Liberal Party victory raises TPP questions

Under the stewardship of its young leader, Justin Trudeau, the Liberal Party has taken control of Canada, raising questions about the future of the Trans Pacific Partnership (TPP).

Trudeau and his party led a so-called "stunning rout" of the Conservative Party – helmed by nine-year prime minister Stephen Harper – and the New Democratic Party (NDP), the official opposition, The New York Times reported. The news outlet cited Harper's "heavy-handed" approach to policies, such as his party's support of TPP, as one reason the Conservative's lost the Oct. 19 federal election in Canada. The Liberal Party captured 185 of the 338 seats in the next House of Commons. The Conservatives, meanwhile, saw their clout in Parliament reduced. With the government shifting into the hands of the Liberal Party, the future of what could be the globe's largest free trade deal looks less clear than it did when the deal was recently reported as completed – and even then, it wasn't such a sure thing.
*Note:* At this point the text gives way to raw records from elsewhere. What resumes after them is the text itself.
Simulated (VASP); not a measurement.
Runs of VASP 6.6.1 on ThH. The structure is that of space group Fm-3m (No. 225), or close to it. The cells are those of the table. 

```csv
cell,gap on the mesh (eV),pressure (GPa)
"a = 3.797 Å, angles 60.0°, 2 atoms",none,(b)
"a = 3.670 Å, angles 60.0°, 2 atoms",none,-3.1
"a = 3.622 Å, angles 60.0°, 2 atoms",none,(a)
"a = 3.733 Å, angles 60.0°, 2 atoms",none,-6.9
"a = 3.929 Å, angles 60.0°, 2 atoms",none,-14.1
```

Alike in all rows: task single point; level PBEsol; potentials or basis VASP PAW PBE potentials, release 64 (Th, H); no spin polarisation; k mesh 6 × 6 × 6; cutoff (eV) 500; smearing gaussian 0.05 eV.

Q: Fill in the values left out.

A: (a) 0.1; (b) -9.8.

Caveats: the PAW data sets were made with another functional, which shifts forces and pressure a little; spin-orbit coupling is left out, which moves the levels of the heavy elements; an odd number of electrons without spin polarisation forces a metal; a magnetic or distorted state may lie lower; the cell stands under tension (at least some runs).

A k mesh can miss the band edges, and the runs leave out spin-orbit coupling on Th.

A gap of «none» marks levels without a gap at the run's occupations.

Liberal Party takes middle path on TPP
While the NDP vigorously opposed TPP and the Conservatives supported the deal, the Liberal Party took a middle road, requesting that the secretive agreement be opened to public scrutiny. A Liberal Party press release from the week leading up to the election called for a release of the details of the Pacific trade deal. The statement noted that the agreement would lift trade barriers, strengthen Canada's middle class and improve the country's free trade opportunities.

However, the statement went on to heavily criticize Harper's secretive approach to the deal.

"The Liberal Party has requested TPP be opened to public scrutiny."

"Your lack of transparency continues to this day," the press release, written by John McCallum, a liberal candidate for Markham-Unionville, as a letter to the prime minister, explained. "Despite a commitment by the Minister of International Trade, Mr. Ed Fast, to release the text of the agreement so all Canadians can judge it on its merits before Election Day, media reports this week state that the details will remain secret. It is troubling that with just four days remaining until Election Day, you continue to refuse to release the text of the agreement for Canadians to see."

Trudeau and the Liberal Party are 'pro-trade'
Trudeau has noted that while he is "pro-trade," he is also "pro-Parliament," indicating that the passage of the TPP should not be the prime minister's decision, the Huffington Post reported. The scope of such a deal would require much consideration before it is approved in Canada, at least according to members of the Liberal Party. And now, with Trudeau's victory, it seems that the 12-nation Pacific trade agreement will be under the microscope for some time in Canada.

"We would have a full discussion in caucus and Parliament, and vote on this as a team. We are very clear in our platform that the Party is pro-trade," Kate Purchase, a Liberal Party spokeswoman, explained to the news outlet in an email.

In the U.S., like Canada, political processes will play heavily into discussion of the TPP.In the U.S., like Canada, political processes will play heavily into discussion of the TPP.

TPP doubts sure to rise in Canada, US, as political processes play out
The middle road approach taken by Trudeau and his party indicates that the deal at least has to be reviewed thoroughly before it is considered by Parliament. The extremely secretive negotiations process under Harper has left the liberals with little in terms of the details of the agreement. While the party has certainly indicated that it is pro-trade, and willing to expand Canada's global trade opportunities, it has also preached careful and transparent consideration of the TPP.

Meanwhile, the political process in the U.S. has also cast a pall over negotiators' recent completion of the trade deal. The presidential election cycle is in full swing there, which means politics will likely play heavily into public discussion of the TPP and subsequently, people's attitudes on the deal. One Democratic frontrunner, Bernie Sanders, I-Vt., has long maintained an opposition to the deal, while the other, Hilary Clinton, also recently came out against the agreement. Meanwhile, many Republicans in Congress have sided with President Barack Obama in support of the TPP. The U.S. presidential election is just over a year away.